I'm glad it turned out for you my friend!
Here's a little advice from a fellow piper, and an old Texan that's been smoking brisket longer than I care to remember. If you want your brisket to be tender and juicy... do this
Leave 1/8 inch of fat on the flat when you trim it up. No need to leave fat on the point, plenty of internal fat there.
Cook the brisket fat side down
. This prevents the meaty part from over-cooking and drying out. This is more noticeable on an offset smoker, but your heat is coming from the bottom I think, so it's still valid. There is a myth that brisket should be cooked fat side up so that the fat oozes down through the brisket. This does not actually happen as people think. It's just a myth... so smoke fat side down
, BUT save all the fat from trimming the brisket and place on splatter screen on rack above brisket.. over the meaty part. This fat will render down during the smoke and slowly drip beefy goodness down onto the meaty part which not only keeps it from drying out, but adds yummy fatty juices
This is just a little twist I do.. it works!
Count on about 1hr smoking per pound
. The only way you will get to temp on a brisket sooner than this is to crank the heat up to 270-300, and that is NOT low and slow smoking. You might as well roast it in the oven. (which is doable and tender, but not smoky, and not kosher lol.
Smoke the brisket at a temp of 225-230 until internal temp of the flat reaches 150, or until it stalls, whichever comes first.

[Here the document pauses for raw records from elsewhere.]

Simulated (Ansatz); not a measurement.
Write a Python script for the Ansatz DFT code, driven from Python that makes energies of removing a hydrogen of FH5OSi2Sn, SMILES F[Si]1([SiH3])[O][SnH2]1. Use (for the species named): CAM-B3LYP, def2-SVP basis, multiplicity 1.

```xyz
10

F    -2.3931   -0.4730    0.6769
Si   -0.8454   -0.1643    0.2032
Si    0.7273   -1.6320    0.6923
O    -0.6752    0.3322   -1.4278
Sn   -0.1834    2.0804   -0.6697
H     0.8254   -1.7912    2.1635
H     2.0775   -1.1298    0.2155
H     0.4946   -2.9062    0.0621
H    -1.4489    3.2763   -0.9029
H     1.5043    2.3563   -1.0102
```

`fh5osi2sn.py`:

Use a remote thermometer and do not open the door (except to add wood chips etc.) until the brisket reaches temp. You have the advantage of being able to do this with that electric smoker. Every time you open the door of that electric smoker you dump all the heat out. Then it has to come back up to temp which just prolongs the smoke.
Once brisket reaches 150 or stalls
, remove and wrap in parchment paper, or foil, parchment paper is better!
Return to your smoker and crank the heat up to 270-300 just until the brisket starts to climb out of the stall
, then lower back to 225-230 and continue the smoke until internal temperature reaches 203
. This is the temp at which your brisket will be tender and juicy, but not over cooked. Anything under that temp and it will not be at it's most tender. Anything over that temp and it will start to dry out.
At this point you have several options...
1) If you're in a hurry to eat asap, remove from smoker, unwrap, let it rest 30-45 minutes, slice and enjoy.
2) If your smart, and your brisket was done several... 1 to 5 hours prior to mealtime... lower temp of smoker to 125 if possible. leave it alone until 30 minutes before mealtime, remove unwrap, slice, enjoy... or
3) Remove from smoker, wrap in foil, then several old towels, place in an ice chest until 30 min before mealtime, then remove, unwrap slice and enjoy.
4) If you want to firm up your bark, remove from wrap, place back on grate, set temp to 300 and cook for 10-15 minutes. Remove from smoker, let rest 30-45 min. slice and enjoy
Points to remember...
If it stalls wrap it up and get that heat up to break out of stall. The cause of a stall is the juices evaporating off the surface and cooling the brisket such that it is not cooking anymore given the heat applied to it. Wrapping it stops the evaporating process. Increasing the heat brings the temp of the brisket UP such that evaporating juices don't matter anymore and it can continue rise in temp until tender.
Leave the smoker closed. Only open when necessary. Use a remote thermometer. This just make the process so much easier. You always know what the internal temp is so you can spot the stall right away, which is important if you want to bust out of it, and get to temp asap, and they are very affordable these days.
Make sure you're slicing the brisket correctly... start on the end of the flat, slice across the grain on the flat, when you reach the point meat on top of flat rotate 90 degrees, continue to slice from big side to small.. until a few inches from the end. slice that off and into burnt end chunks.
If you're interested in learning to do some yummy pork candy (smoked pork belly) PM me for details. I'm sure I've already glazed some eyes over with this long-winded post. lol
Good luck to you brother. Smoking meat is a wonderful and satisfying endeavor.
Even after 50 years of doing it I still learn new stuff all the time.
So never give up and keep on smokin!